Daryl Gray, 13, said he did everything he could think of to get relentless school bullies off his back. But when his talks with teachers and his efforts to ignore the name-calling and physical abuse failed, he finally fought back. And now he's paying for it.
Daryl, convicted of aggravated battery after he hit his classmate with a pencil, has been fined and sentenced to probation for his actions.
Daryl said the incident occurred after the boy hit him during math class earlier this year.
"I was trying to do my assignment. The student was messing with me," Daryl said on ABCNEWS' Good Morning America. "I didn't want to fight him, so I tried walking away, but when punched me, I started defending myself."
The boy Daryl hit with the pencil suffered a serious wound on his face, which has left a visible scar.
Daryl says he's never fought back at any of his bullies before, even when a boy purposely urinated on his shoes in the school restroom.
The boy's defense attorney says the judge's decision to sentence Daryl to probation will send parents and students a mixed message about how to react to bullying.
"They are taught that they cannot fight back. If they do, they will be charged under the criminal code," said Daryl's attorney, Audrey Johnson. "But as a parent, of course you don't want your children to go to a place and not feel safe and protected."
During his court hearing back in April, Judge Leslie Gresham refused to consider arguments by Daryl's lawyer that he acted in self-defense.
Daryl, a Jehovah's Witness, has been taught not to use violence against others, according to his mother, Jeanette Gray.

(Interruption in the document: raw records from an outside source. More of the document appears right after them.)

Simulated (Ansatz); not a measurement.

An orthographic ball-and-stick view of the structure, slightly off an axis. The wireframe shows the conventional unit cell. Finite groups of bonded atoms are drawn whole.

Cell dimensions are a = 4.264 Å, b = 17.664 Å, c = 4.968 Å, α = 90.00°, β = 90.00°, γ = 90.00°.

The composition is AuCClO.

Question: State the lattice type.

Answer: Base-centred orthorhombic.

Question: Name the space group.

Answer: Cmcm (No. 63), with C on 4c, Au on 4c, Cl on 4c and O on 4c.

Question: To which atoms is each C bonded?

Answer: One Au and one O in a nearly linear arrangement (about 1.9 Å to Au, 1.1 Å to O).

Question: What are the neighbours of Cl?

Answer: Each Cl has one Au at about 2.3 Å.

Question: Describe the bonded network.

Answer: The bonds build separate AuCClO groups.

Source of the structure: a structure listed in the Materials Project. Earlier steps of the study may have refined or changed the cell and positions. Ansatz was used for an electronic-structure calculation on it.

"He's not that type of child. He's a very mild-mannered child," Gray said.
Daryl, who cried at his sentencing hearing Wednesday, says kids at his school are still making fun of him daily even after all that he's been through.
"Most of the time they call me white," said Daryl, who is black. "It's better than what they were calling me before. But I've learned not to deal with them."
Gray was sentenced to 90 days of probation, a $332 fine and 16 days of community service.
Gray says her son no longer wants attend the school because he fears the bullying will never end.
"I talked to the teachers, I e-mailed the board of education, I did everything possible and it didn't stop," she said.